May 3rd, 2017 · No Comments · London, tourism, Travel

That is what a person does. You go to London, you eventually make your way over to the West End and settle in at one of those grand old theaters and let someone sing and dance at you for two or three hours.

We carried out that plan perhaps too aggressively.

Starting from the Montpellier airport we went through the usual suffering on leg-room-is-for-losers QueasyJet and landed at Gatwick, south of London at about 5. We checked no bags but still needed a half hour to get through immigration and customs. Then it was another half hour on the Gatwick Express, into Victoria Station in London, followed by a cab ride to the southside hotel, and our chances of making a 7:30 curtain were starting to dim.

We got Underground directions from the front desk of the expensive little/old hotel (all London hotels are expensive), and were outside the Dominion Theater (opened in 1929 as a movie theater) after five subway stops (and one change).

We went through security (terror is not unknown, in London) and joined the queue for purchasing tickets, got those for 29 pounds (about $37 dollars under the more favorable post-Brexit exchange rates) and were in our soft seats 10 minutes before curtain. Too easy.

We saw An American in Paris, which is based on the 1951 movie of the same name which, in turn, was based on the 1928 symphonic poem (of the same name) by George Gershwin.

The current play features several themes from Gershwin’s piece, with lyrics added by his brother Ira, some other Gershwin songs snatched from other work — and adds some clever scenery and wardrobe flourishes.

Mostly, though, it is about dancing. Madcap, nearly nonstop dancing, led by Robert Fairchild, a GI turned Parisian artist, who spends most of three hours spinning or lifting or leaping, with a high level of grace, even for a principal of the New York City Ballet.

It is fair to wonder how Fairchild gets through a show without spraining or snapping something. Well, actually, you wonder it for just about everyone in the cast.

(Also, dancers … when they do the same routines in every show, does it get dull? Is it enough to get paid for dancing, or would it be more fun if you didn’t do the same exact dance numbers night after night? Is it the artistic cousin of assembly-line work? Just wondering.)

The Gershwin tunes, familiar to many of us on the high side of age 50, give the show some familiarity and provide some of the structure for what is otherwise a fairly flimsy plot.

With intermission pushing the show to three hours, the patience of some of the viewers was tested; some left during the break.
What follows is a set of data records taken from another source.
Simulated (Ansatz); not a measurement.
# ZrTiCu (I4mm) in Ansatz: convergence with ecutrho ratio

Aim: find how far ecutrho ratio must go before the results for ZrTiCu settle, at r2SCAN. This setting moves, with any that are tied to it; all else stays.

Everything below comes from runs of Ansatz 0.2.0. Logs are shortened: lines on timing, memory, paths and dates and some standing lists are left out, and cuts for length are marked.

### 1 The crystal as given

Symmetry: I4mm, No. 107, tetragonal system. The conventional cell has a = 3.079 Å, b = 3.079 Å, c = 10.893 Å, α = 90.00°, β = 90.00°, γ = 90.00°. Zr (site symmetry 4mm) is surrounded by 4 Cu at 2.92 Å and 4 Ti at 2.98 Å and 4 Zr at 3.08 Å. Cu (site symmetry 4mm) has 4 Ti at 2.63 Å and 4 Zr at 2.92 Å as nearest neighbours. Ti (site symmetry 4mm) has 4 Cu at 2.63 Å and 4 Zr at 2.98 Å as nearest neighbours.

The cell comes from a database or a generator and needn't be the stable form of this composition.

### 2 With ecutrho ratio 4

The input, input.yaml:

I liked it. As The Guardian’s review put it: The show “not only offers an eclectic range of Gershwin songs but is also a riot of color and movement”.

So, out into the London night where even on May 3 the mercury could not stay on the high side of 50 degrees Fahrenheit under the thick layer of clouds, a bit of snack (to take the place of dinner) at an all-night diner a block away, and back to the hotel, getting lost only once. OK, twice.

Tomorrow, a museum and another musical. As one does, in London.